Closing Time: Mookie Betts continues to separate himself from pack, leads Red Sox to rout of Rays
|08.29.14 at 10:45 pm ET|
ST. PETERSBURG, Fla. — Mookie Betts is the one guy who is remaining true to the script.
With the player many perceive as the starting center fielder for the 2015 Red Sox — Rusney Castillo — ready to make his professional debut a couple of hours away in Fort Myers, Sunday, the guy who is making a pretty powerful impression at the position continued pushing his stock upward Friday night.
Betts is one of the few highly touted Sox youngsters to actually offer the kind of standout performances once expected of Xander Bogaerts, Jackie Bradley, Will Middlebrooks and a cavalcade of young pitchers. The 21-year-old’s latest separator? A second-inning grand slam, making the outfielder the youngest Red Sox player to go deep with the bases loaded since a 20-year-old Tony Congliaro on Aug. 24, 1965.
(It was Betts’ first grand slam as a professional. “I can’t tell you the last time I hit a grand slam, going back to high school,” he said. “I honestly don’t remember hitting one in high school, either. Just to hit one is pretty enjoyable.”)
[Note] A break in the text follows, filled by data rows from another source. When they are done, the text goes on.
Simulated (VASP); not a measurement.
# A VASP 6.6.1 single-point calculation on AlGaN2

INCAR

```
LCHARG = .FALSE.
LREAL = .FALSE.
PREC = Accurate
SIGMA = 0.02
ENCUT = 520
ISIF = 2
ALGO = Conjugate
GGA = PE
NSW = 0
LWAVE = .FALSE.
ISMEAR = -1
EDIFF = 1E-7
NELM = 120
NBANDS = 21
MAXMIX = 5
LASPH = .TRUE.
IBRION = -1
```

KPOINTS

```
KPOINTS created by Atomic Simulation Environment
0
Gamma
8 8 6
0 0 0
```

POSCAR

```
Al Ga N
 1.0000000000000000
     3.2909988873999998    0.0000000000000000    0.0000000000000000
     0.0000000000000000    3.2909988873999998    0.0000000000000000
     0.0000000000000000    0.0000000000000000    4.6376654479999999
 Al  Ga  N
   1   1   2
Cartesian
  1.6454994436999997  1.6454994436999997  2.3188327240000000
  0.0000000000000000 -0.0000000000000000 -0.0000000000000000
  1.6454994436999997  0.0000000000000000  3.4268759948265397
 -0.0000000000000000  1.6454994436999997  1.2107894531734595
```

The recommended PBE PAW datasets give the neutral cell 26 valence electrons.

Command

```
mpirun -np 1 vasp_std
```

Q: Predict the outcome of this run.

Just for good measure, Betts continued his ascension as a legitimate big league outfield by robbing Kevin Kiermaier of extra bases in the fifth inning with a leaping catch just before the center field wall.
The grand slam was the signature blow for the Red Sox in their 8-4 win over the Rays. It also played a key role in a pair of innings in which the visitors batted around the order in the first two frames of a game for the first time since Aug. 14, 1962.
Coming into the series opener, Betts’ numbers since his most recent call-up weren’t electric, totaling a .242 batting average, .390 on-base percentage and .784 OPS. But what offered encouragement even before the grand slam was how his approach had remained consistent from when he tore through the minors.
Betts has been successful in all three of his stolen base attempts, while drawing two more walks than strikeouts (8-6). He has also shown an ability to make adjustments, going 4-for-10 with a walk when facing a pitcher for a third time in any one game.
“You know he generates quite a bit of bat speed so it’s not so much the size that’s the predictor of power but in a short period of time in his pro career he’s … I think the last two years, he’s led the organization in extra base hits or slugging percentage,” said Red Sox manager John Farrell. “It is a little surprising when you see the stature of him. When you boil it down to the bat speed, it’s very good.”
“I kind of knew I had the ability to do it,” said Betts in regards to his extra-base power. “I don’t think anybody else believed in me, but I believed in myself to do it. It was just a matter of learning the pitches to swing at and grooving my swing to where when I get those pitches, I’m able to do something with it.”
If one Red Sox youngster was to be identified as giving off the impression of a viable major leaguer for ’15, it’s Betts.
Also of note …
— Daniel Nava stole third with the Red Sox carrying an 8-3 lead in the seventh inning. It was the same exact score (with the Rays winning) and inning Yunel Escobar executed such a steal on May 25, leading to a bench-clearing fracas between the teams.
— Starter Anthony Ranaudo was solid in his third major league start, allowing three runs on five hits, striking out four and walking three in six innings. He finished throwing 99 pitches. In 18 big league innings, the righty has given up nine runs, improving to 3-0.
“He’s done a very good job of balancing the temporary status of things and we’re hopeful and likely remains with us as we go forward,” Farrell said. “His mound presence and his poise is one thing that continues to shine through in the three outings he’s made for us.”
— Yoenis Cespedes had two more RBIs (along with a pair of hits) to give him 22 in 25 games with the Red Sox. Cespedes also made another underhand throw from the warning track, launching it all the way to second base after catching an Evan Longoria line-out in the sixth inning.
“I’ve been doing that for years,” he said of the unique throw. “I did at times last year, but really started messing around with it more this year. It’s just something fun to do. It’s a way to have fun out there.
“I just do it when it comes to me. I don’t plan it. When I was back in Oakland there would be times I would do it seven or eight times a game.”